Gus Van Sant remains one of the highest-profile gay filmmakers working today, and even though his new movie Promised Land is an eco-drama about fracking (an "issue film," as some have called it) with nary a mention of the LGBT community, it's impossible to think of Van Sant without remembering his gay-interest films: Mala Noche, My Own Private Idaho, Elephant, and Milk.
Promised Land marks the director's return to another hallmark of his career: Matt Damon. Damon, who scored an Oscar with Ben Affleck for writing Van Sant's film Good Will Hunting, cowrote Promised Land's script with The Office star John Krasinski. Together they lead a cast that includes Frances McDormand, Rosemarie DeWitt, and Hal Holbrook in a fabulous supporting turn.
We caught up with the 60-year-old director for a quick chat about Krasinski and Affleck's writing dynamic, his favorite new gay movie, and the best casting decision of his career.
AfterElton: Matt Damon is one actor who has proven his versatility. Did working with him on this film reveal anything new about him? Any surprises?
Gus Van Sant: I don't know if I work in ways where I'm conscious of what actually surprises me. As a viewer, sometimes you would be. I just take what I can get -- and then try to figure out how it works into the idea of the movie. If there are surprises, I don't know if I'd call them surprises to me.
AE: What do Damon and Krasinki bring out of each other as writers?
GVS: I heard [Damon] say just yesterday that he wouldn't necessarily write much unless he had a writing partner. Or he wouldn't write at all. It's not like he's turned out a bunch of screenplays in his spare time. I think he's used to writing from the perspective of a performer. Because they're both performers, they can act out ideas or do scenes together as they're writing. The writing comes from those scenes, that imagining. They're making each other laugh by imagining a scene in a given part of the story, and they get into it. I've seen them do it. Even if it was a wrong turn. "What if you two guys were playing pool together?" And they'd visit it, and start doing it. They'd make stuff up. If they liked the dialogue that came out, then they might take out the pool table [in the scene]. They're actually writing, but they're writing out loud. They both need someone to ping-pong off of. In John's case, he can go faster than Matt and be as quick-witted or quicker -- probably quicker. And probably because Matt feels John is quicker than he is, there's some competitiveness there.

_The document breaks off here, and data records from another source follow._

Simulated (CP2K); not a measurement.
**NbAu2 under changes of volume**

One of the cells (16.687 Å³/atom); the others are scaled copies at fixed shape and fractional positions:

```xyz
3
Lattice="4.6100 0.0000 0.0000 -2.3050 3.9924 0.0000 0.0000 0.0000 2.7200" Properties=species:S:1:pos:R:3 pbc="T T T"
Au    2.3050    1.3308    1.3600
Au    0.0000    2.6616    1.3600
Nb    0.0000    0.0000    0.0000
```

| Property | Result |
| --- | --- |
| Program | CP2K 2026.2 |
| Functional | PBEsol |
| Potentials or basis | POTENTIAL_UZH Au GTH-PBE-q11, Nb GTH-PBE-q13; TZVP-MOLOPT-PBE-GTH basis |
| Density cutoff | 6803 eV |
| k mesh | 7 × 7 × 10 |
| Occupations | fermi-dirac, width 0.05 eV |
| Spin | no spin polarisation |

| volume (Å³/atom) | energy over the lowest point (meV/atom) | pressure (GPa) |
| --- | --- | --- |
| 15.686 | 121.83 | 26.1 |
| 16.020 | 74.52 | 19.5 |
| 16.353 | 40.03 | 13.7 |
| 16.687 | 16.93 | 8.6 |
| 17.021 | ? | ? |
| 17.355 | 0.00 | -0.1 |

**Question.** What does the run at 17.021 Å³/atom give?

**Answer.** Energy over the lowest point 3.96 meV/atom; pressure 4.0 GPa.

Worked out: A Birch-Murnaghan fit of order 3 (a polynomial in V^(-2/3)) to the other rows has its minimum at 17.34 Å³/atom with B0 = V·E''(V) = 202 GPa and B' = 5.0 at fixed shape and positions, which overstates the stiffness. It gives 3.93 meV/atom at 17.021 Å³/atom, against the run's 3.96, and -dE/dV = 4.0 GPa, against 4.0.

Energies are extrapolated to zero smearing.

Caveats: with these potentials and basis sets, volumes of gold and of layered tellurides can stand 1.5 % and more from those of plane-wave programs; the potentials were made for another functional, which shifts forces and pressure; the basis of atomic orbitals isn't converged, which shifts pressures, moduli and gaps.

AE: The town where Damon and McDormand plot to move in and drill is both beautiful and nondescript. What were you looking for when choosing the film's Kentucky town?
GVS: It just needed to be a great-looking but depressed town, a town that seemed not depressing, but not super at the top of its game. It's a town that could use a good business to come in.
AE: One thing I routinely love about your movies is casting. From Nicole Kidman in To Die For to Sean Penn in Milk, there's a great range of actors at the top of their game. Do you have a favorite or most inspired casting decision in your career?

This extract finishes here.